Joint Committee on the Draft Charities Bill Written Evidence


Memorandum from the Colleges of Cambridge University (DCH 88)

  1.  The Cambridge Colleges generally welcome the draft Bill as a fair and balanced attempt to modify charity law. Their comments on the detail of the Bill are as follows.

  2.  The definitions of the public confidence objective ("to increase public trust and confidence in charities"), in clause 5 of the Bill, and of the compliance objective ("to increase compliance by charity trustees with their legal obligations in exercising control and management of the administration of their charities"), in clauses 5 and 11(3), use the word "increase" where "maintain" and "promote" would be more accurate and less tendentious words.

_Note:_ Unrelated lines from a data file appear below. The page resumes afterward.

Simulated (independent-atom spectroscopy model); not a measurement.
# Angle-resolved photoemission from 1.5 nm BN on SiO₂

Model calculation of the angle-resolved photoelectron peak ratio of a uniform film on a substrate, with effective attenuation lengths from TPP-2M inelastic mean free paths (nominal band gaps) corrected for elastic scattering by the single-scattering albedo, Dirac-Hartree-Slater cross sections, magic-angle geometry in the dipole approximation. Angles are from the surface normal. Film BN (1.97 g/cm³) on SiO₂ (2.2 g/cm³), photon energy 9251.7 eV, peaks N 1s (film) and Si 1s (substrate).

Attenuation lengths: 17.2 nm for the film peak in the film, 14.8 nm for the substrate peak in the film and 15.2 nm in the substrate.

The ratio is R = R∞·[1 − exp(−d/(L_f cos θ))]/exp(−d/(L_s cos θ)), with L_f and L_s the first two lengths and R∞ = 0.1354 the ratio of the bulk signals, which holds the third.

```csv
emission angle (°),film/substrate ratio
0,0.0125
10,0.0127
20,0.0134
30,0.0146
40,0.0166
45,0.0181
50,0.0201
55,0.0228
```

  3.  The removal, by clause 9(3), of the Cambridge Colleges from paragraph (b) of Schedule 2 to the Charities Act 1993 would require them to be registered charities and would thus subject them to the accounting requirements of section 42(1) of the 1993 Act (as detailed by the Charities (Accounts and Reports) Regulations 1995 (5,1. 1995, No. 2724) and 2000 (S.I. 2000, No. 2868)). The form of accounts of the Colleges is prescribed by University Statute (made under the Universities of Oxford and Cambridge Act 1923 and having the force of delegated legislation) which provides for a modem form of accounts adapted to financial circumstances of the Colleges and in conformity with U.K. Accounting Standards. The 1993 Act itself recognises (in the case of companies registered under the Companies Acts) that, where other regulatory requirements made under statutory powers apply, section 42 should be displaced. At the very least the Bill should clarify the position for the Cambridge Colleges.

  4.  Clause 27 of the Bill (inserting new sections 73A and 73B into the 1993 Act) provides, by section 73A(7). that section 73A will not apply to remuneration for services provided by a person under a contract of employment. The exception should be extended to apply to remuneration for services performed as an office-holder, in order to remove doubt in the case of Heads of Colleges and other office-holders who are not necessarily employed under a contract of employment.

  5.  The Colleges are disappointed with the restricted nature of the power to spend capital contained in the proposed new section 75A of the 1993 Act, introduced by clause 33 of the draft Bill. What is needed is a comprehensive general provision to permit charity trustees of whatever sort to adopt a total return investment policy which defines appropriate safeguards to protect the real value of the endowments of a charity and, so far as appropriate, the wishes of donors. The reason for the exclusion of corporate bodies such as the Cambridge Colleges from the ambit of the proposed new section 75A is not stated in the Explanatory Notes to the Bill and is entirely unclear. Moreover, the Bill might profitably have clarified the current uncertainty of the power of the Charity Commission to act m that area under section 26 of the 1993 Act in accordance with their Operation Guidance 83 "Endowed Charities: A total return approach to investment" (section 26(5) of the 1993 Act contains an express prohibition on the authorisation of action prohibited by the trusts of the charity). And it would be appropriate, in view of the proposal to require the Cambridge Colleges to become registered charities, if section 26(6) of the 1993 Act were amended to include the Universities and College Estates Acts 1925 and 1964 in the list of disabling Acts there mentioned.